Putnam’s History of Aircraft: Pioneer Aircraft Early Aviation to 1914, Philip Jarrett series editor, Putnam Aeronautical Books, 2002.
“Of all human achievements,” Jarrett writes in his Introduction, “flight took the longest to accomplish and posed the greatest challenges. Down through the ages, some of the world’s greatest thinkers, scientists, and inventors invested time and effort in the search for the solution to a problem that most lesser mortals thought insoluble—though the dream of flight was a continual fascination, featuring in mythologies, literature and art around the globe.”
Here are tidbits about the earliest of these, gleaned from this fascinating book and with my usual Internet sleuthing. There’s even a moral message as well.
Alexander the Great’s Flying Machine. Professor Clive Hart, University of Essex, is one of eight contributors. He writes, “After Alexander the Great had conquered all known countries on land he tried to extend his dominion over the sea and the air.”
Hart continues, “To show he was lord of the air he invented an airborne chariot: to a wicker basket he attached two—some accounts say four—hungry griffins. He put a dead carcase on a pole or spear, holding the pole so that the carcase was raised above the griffins’ heads. When they attempted to fly up to the meat they carried the basket and Alexander aloft. When he satisfied his curiosity about the regions of the air, he held the carcase below the griffins, which obligingly flew him down to earth again.”

Alexander the Great carried aloft by griffins. This and following image from Pioneer Aircraft.
“This legend, immensely popular during the Middle Ages,” notes Hart, “was one of many revealing the enduring strength of the human desire to fly. Ridiculous and impractical though it may be, and of course griffins are mythological beasts, it is nevertheless more or less rational in design.”
Early Conceptualizations. Hart cites Jules Duhem, who wrote Histoire des Idées Aéronatiques Avant Montgolfier, 1943. Duhem arranged early concepts of flight into five groups: “Appeals to supernatural forces; Harnessing the forces of the natural world; Attempts to modify the natural world by use of technology; Attempts to use nonexistent or impossible natural forces; and Successful combinations of technology and natural forces.”

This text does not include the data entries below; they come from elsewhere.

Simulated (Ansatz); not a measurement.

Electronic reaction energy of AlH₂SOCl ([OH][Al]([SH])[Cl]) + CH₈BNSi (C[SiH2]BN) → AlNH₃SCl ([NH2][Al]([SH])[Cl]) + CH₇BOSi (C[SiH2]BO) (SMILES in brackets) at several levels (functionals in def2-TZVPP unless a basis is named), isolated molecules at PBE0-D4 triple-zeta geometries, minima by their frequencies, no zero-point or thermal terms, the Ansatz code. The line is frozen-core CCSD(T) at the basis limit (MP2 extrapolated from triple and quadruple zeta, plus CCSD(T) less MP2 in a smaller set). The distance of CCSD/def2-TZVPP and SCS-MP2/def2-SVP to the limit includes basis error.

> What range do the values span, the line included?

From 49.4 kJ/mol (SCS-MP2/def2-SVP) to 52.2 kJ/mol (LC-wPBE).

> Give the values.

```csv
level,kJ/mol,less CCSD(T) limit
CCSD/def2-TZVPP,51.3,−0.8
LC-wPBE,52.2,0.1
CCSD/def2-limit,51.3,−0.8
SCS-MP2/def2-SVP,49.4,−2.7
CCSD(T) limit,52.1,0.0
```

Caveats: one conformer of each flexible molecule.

Alexander’s control of the carcase stick nudges his attempt into the third group; griffins, into the fourth.
Daedalus and Icarus. Imprisoned in the great maze of Crete, Daedalus made wings for himself and his son to escape. Hart recounts, “In his Metamorphoses [8 A.D.] Ovid wrote a version of the story which influenced generations of writers and proved suggestive to many inventors: “… He laid out feathers in order, first the smallest,/ A little larger next it, and so continued,/ The way that pan-pipes rise in gradual sequence./ He fastened them with twine and wax, at middle,/ At bottom, so, and bent them, gently curving,/ So that they looked like wings of birds, most surely.” This, from a 1955 translation by Rolfe Humphreys.
Icarus’ Fate: a Theological View. “While the wings themselves were a success,” Hart notes, “Icarus ignored his father’s warning that he should not attempt to fly too high. He flew too close to the sun, which melted the wax holding the feathers together so that he fell into the Icarian Sea (named after him) and was drowned.”

Spiegel der waren Rhetoric, 1483, by Friedrich Reidrer. The diving birds, by contrast, have a natural affinity with their environment.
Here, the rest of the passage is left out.